Allow wiring to determine autoindexing

Status: New

I am not lucky enough to have all of my While Loop tunnels be Last Value and For Loop tunnels to be autoindexing.  I seem to spend a lot of time undoing some favors that LV thinks it is doing for me.  I would like to be able to determine at wiring time the behavior of a tunnel, and I propose the following:

 

AutoindexWiring.png

 

Tunnels created by dragging a wire across a loop boundary (For or While) should be Last Value.  I view it as 'I dragged from Point A to Point B, there should be no change in data type.'

 

Tunnels created by tacking a wire to the loop boundary should be autoindexing.  I now view this as 'I specifically tacked the wire here to change the datatype'.

 

Simple, consistent behavior between all loops and data types.  No need to guess my intentions since I spell them out explicitly.

7 Comments
johnsold
Knight of NI

I think it might be better to use the nature of the sink to determine the tunnel type. Wire through the loop boundary to a scalar sink (indicator terminal or input to function or VI) and you get Last Value. Wire to an array sink results in auto-indexing. Of course a mismatch will produce a broken wire. Tacking to the boundary or terminating the wire without a connection outside the loop produces the effects which now occur. 

 

This method allows the programmer to explicitly tell LV what the data will be doing without adding any extra actions, so it should improve productivity.

 

This would be less of a change from current behavior. I think it would be more quickly learned and accepted by people accustomed to the existing system.

 

Lynn

Darin.K
Trusted Enthusiast

Upstream type propagation can be fraught with peril, polymorphic inputs in particular could have interesting effects.  What if you are wiring to Add, for example.   That is one of the reasons I typically prefer explicit methods over "smart" automatic methods.  

JÞB
Knight of NI

In principle I agree that some better tunnel type "Smarts" might be in order.  But, I can't say I agree that dragging a scalar wire across a For loop boundry should default identically to dragging a scalar wire across a While loop boundry.  In many cases (e.g. Error Out, Refnum) I would prefer a SR on a For Loop and a Last Value on a While Loop.

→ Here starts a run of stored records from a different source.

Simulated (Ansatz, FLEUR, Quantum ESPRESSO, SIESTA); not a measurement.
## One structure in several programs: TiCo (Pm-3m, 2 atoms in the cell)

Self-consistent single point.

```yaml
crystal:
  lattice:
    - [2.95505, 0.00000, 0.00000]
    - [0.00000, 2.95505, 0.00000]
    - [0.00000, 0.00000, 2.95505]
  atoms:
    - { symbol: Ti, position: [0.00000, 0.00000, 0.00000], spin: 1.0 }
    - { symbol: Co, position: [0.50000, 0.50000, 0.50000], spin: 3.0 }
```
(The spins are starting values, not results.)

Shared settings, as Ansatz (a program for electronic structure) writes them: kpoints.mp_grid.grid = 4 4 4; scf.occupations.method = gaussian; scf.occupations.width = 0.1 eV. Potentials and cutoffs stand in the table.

"Should be" isn't "Is" -Jay
Darin.K
Trusted Enthusiast

This idea is removing "smarts" not adding them. 

 

<OT>

 

If I want a SR then most times I simply wire a loop and convert the FN to a SR.  done and done.  Now if they fixed the FN then the conversion would not even be necessary.

 

http://forums.ni.com/t5/LabVIEW-Idea-Exchange/An-output-terminal-for-feedback-nodes-that-mirrors-the...

 

With conditional autoindexing in place I consider this one of the biggest, if not the biggest syntactical hole in LV.

 

</OT>

johnsold
Knight of NI

Darin,

 

I had not thought about polymorphic inputs.  With those it would probably only be practical to use a default behavior, even if it is wrong more than right.

 

Maybe an environment option to allow the programmer to select the behavior could be considered.

 

Lynn

Darin.K
Trusted Enthusiast

@Lynn, could you elaborate on the issue you are envisioning?  I may need another cup of coffee but I am not seeing it. 

 

If you were to pull a scalar out of a for loop and try to wire it to Index array directly you would get a broken wire, but you can already click that wire and 'Enable Indexing at Source'.  Likewise if you pull a scalar into an array input you can 'Disable Indexing at Source'.  Of course these options should be improved (they are limited in scope now to array primitives), but the mechanism is there.  After a few trips I'll wager it becomes second nature to get it right the first time.

 

Even if you wind up with the same number of miswirings, there is an important distinction for me.  I have learned to live happily with my own mistakes, if I screw something up it is on me.  I get a bit miffed when I get a screw up from the LV IDE trying to guess what I wanted to do. 

 

There is a style to the LV IDE which lags far behind other IDEs that I use.  Things like Intellisense anticipate the choice you are making and often very effectively narrow the choices.  You still get to decide, but the choice is within the workflow.  LV most often looks at what you have done, and tries to clean up after you.  This leads to a lot of "no really, this is what I wanted to do".  Right now when you pull a wire across a loop boundary you are making a choice to index or not, this idea let's you make that choice as you are pulling the wire.  The current method makes a choice for you and forces you to come back and clean up the mess.  And while I think the new conditional/concatenating terminals are one of the best new features in a long time, their side effect is that the enabling/disabling of autoindexing involves a longer menu now (you have to enter a submenu).  In fact, that is probably what brought this idea to a head, the change made my workflow much harder so I finally noticed the pain.

johnsold
Knight of NI

When I suggested an environment option I was thinking that Preferences (or Tools >> Options) could have a selection on the Environment page or the Block Diagram page to choose the current behavior, Always Last Value, Always Autoindexing, the tack wire method which you propose, or some other option.

 

I recognize your valid concern about upstream type propagation, but in cases where the connection is unambiguous, such as wiring to a scalar terminal (indicator or non-polymorphic function like index on Array Subset), the tunnel type matching the sink would save a few clicks.